HELP! I am Stuck in My Body!

As a woman I have been reduced to a commodity for centuries. My worth, based on my physical exterior and its usefulness to men.  I am simply the house of the womb and a unit used for sexual pleasure.

And because of this, I have internalized these functions as my sole purpose. The sole definition of my femininity.  

I've been told…I am valuable if I am a virgin.  If not I have given myself away and have tarnished my body and soul.  No longer am I special for my future husband and a chunk of my identity has been broken away.  

And if I am not a virgin, I can find validation in my sensuality and sexuality.  I can sell myself short and use my body merely as a tool to afford male’s with physical pleasure.  Never once thinking about my own wants and desires, I can hand over my pleasure (to a man) in order to fulfill his sexual needs.  

But the thing is! 

I do not live in my body.  

Well yes my spirit is housed there. But who I am…who I truly am is not identified by the social standards and limitations projected upon me.  

I am spirit. More than my breast and hips. More than my purity or impurity. My worth is not derived from how large or small my behind is, my choice to have sex or not, my physical beauty or lack there of, or my decision to show off my body or to cover it. I can not and will not be defined by tangible ever changing standards of beauty, femininity, and/or worthiness.  
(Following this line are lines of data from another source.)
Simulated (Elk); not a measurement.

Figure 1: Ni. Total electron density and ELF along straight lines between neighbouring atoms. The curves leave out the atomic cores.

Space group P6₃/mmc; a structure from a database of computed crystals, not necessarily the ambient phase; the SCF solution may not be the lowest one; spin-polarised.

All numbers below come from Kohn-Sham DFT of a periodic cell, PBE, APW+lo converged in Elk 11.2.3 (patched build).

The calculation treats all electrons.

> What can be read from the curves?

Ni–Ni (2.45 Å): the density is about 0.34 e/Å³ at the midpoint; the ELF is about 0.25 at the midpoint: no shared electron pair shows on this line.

I am more than my body. I am my soul. 

Tuesday, September 2, 2014

When did you Realize you are Black?

Recently I was texting a close friend who, like I, is away at college.  During the conversation she abruptly asks “when did you realize that you are black?”  

My immediate answer was the first time I was called the ’N’ word by a white classmate in middle school.  But looking back I really can not say that was a turning point in my racial identity.  I only look back on that experience now and think ‘WOW’ that was deep.  But at the time it seemed kind of trivial.  

As I think further about the question I think about the journey of my racial identity.

I attended a diverse montessori school from the age of two to fourteen.  As most children in preschool to elementary school, I was color blind.  It was not until my latter elementary school years when I began spending summers with my cousins that I began to recognize color at all.  Even at that time I did not understanding my own blackness but I was beginning to realize that there were differences connected to ones skin tone and how that person is perceived.  

During those summers with my cousins I was teased…teased for being “too white”.  Apparently my vocabulary and my mastery of proper english articulation was an indiction that I was not black enough.  

In middle school I can remember some of my white peers joking about how I wasn’t a “real” black person.  I would ignorantly laugh along with them in agreement, oblivious to the implication of their lightheartedness. 

At that time in my life, and the lives of my cousins and peers, being Black was based off the oh-so popularized stereotypes of hip hop culture.  Being educated, articulate and cool headed was, and to a large degree still is, not characteristics assigned to those within the Black culture. 

It was not until high school that I “realized” that I was black and began to understand what that meant to myself and others. Going to a predominately white school full of white privilege and ingrained racism, I found that being black was all about a shared history, not about slang, gold chains, and apple bottom jeans. 


And that’s when I found the truth in my melanin.